Now that we have combined the payroll data with the team statistics, we can easily render side-by-side boxplots comparing team payroll between the AL and NL over the years.

ggplot(data = payroll_teams) + 
  geom_boxplot(mapping = aes(x = factor(yearID), y = adj.payroll/1e6, fill = lgID), alpha = 0.7) + 
  labs(x = "year", y = "payroll (millions)") +
  theme(axis.text.x = element_text(angle = 90)) +
  scale_fill_manual("league", values = c("darkorange", "deepskyblue"))

The boxplots reveal no systematic differences between the leagues.

Payroll and wins

Now that we have a basic understanding of the distribution of team payroll over the years, we can investigate whether payroll helps explain a team’s Win-Loss record with a scatterplot with a linear smoother.

ggplot(data = payroll_teams, aes(x = adj.payroll/1e6, y = W)) + 
  geom_point() + 
  geom_smooth(method = "lm") + 
  labs(x = "payroll (millions)", y = "wins")

The scatterplot reveals that teams with higher payrolls win more games, on average; however, there is a substantial amount of variability in the scatterplot!

To further explore this trend, we zoom into the individual seasons by faceting the scatterplot by season.

ggplot(data = payroll_teams, aes(x = adj.payroll/1e6, y = W)) + 
  geom_point() + 
  geom_smooth(method = "lm") + 
  facet_wrap(~ yearID, ncol = 5) + 
  labs(x = "payroll (millions)", y = "wins")

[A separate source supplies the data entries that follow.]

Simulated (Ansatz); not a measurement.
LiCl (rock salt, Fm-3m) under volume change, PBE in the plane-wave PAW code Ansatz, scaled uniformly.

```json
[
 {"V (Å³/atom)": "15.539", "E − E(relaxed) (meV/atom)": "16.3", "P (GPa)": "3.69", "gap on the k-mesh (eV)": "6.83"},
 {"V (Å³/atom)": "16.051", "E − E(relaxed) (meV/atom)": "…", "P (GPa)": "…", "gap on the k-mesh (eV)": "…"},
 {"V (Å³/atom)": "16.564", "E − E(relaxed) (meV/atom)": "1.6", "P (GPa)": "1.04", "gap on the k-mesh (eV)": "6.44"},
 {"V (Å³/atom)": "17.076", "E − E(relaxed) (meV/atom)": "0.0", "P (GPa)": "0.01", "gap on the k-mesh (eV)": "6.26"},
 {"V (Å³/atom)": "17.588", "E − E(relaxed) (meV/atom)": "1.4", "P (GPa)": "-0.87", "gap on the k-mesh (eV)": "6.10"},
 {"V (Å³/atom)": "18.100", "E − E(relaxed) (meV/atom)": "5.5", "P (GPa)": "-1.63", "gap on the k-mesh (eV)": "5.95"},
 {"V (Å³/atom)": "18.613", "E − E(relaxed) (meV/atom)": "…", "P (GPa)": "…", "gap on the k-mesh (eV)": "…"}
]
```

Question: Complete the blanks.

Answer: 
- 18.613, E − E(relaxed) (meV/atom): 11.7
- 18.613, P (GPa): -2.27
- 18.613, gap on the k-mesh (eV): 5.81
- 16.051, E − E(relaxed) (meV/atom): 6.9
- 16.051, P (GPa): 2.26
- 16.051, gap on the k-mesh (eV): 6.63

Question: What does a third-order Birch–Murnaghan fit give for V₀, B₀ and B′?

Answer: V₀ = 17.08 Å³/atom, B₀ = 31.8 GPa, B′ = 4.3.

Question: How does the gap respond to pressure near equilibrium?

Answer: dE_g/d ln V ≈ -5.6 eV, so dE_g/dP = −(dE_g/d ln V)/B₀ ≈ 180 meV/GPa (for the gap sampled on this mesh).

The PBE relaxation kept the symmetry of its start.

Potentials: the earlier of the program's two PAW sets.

The faceted scatterplot reveals that this positive linear trend is present in most seasons, but not all. In some seasons there appears to be no trend (1987, 1990, and 1992), and in many the trend is so slight that we need to be cautious with our interpretations (this is the case for recent years).

Payroll and the playoffs

While payroll may not be especially useful at predicting a team’s Win-Loss record, it could still be revealing with regard to playoff berths. To explore this we need to pull in postseason information, which is contained in seriespost.

postseason <- collect(tbl(lahman_db, "seriespost"))
head(postseason)
yearID round teamIDwinner lgIDwinner teamIDloser lgIDloser wins losses ties
1884 WS PRO NL NYP AA 3 0 0
1885 WS CHC NL STL AA 3 3 1
1886 WS STL AA CHC NL 4 2 0
1887 WS DTN NL STL AA 10 5 0
1888 WS NYG NL STL AA 6 4 0
1889 WS NYG NL BRO AA 6 3 0

The postseason data frame contains what team won and lost each postseason game in each season. While this is interesting, we need to create a data set containing the teams that made the playoffs in each season. To do this we’ll focus on four columns:

postseason <- select(postseason, yearID, teamIDwinner, teamIDloser)

Next, we use gather to collapse the teamIDwinner and teamIDloser columns into teamID and win columns.

postseason <- gather(postseason, key = win, value = teamID, teamIDwinner, teamIDloser)

Since we are not interested in whether a team won a specific series in the playoffs—this information is already in teams_tbl—we drop the win column and summarize the data set so that each team has only one entry per season.

postseason <- select(postseason,-win)
postseason_grouped <- group_by(postseason, yearID, teamID) 
playoffs <- summarize(postseason_grouped, playoff = "Y")
head(playoffs)
yearID teamID playoff
1884 NYP Y
1884 PRO Y
1885 CHC Y
1885 STL Y
1886 CHC Y
1886 STL Y

Next, we join payroll_teams and playoffs for plotting.

payroll_postseason <- left_join(payroll_teams, playoffs, by = c("yearID", "teamID"))

left_join introduces NAs to fill in these missing values in the playoff column (teams that did not make the playoffs). The following command replaces these NAs with N so that the column contains only Y and N values.

payroll_postseason <- 
  mutate(payroll_postseason, 
         playoff = ifelse(is.na(playoff), "N", "Y"))

Using the new playoffs data and the payroll_postseason data we can easily create a dotplot of the payroll by season, using color to indicate whether a team made the playoffs.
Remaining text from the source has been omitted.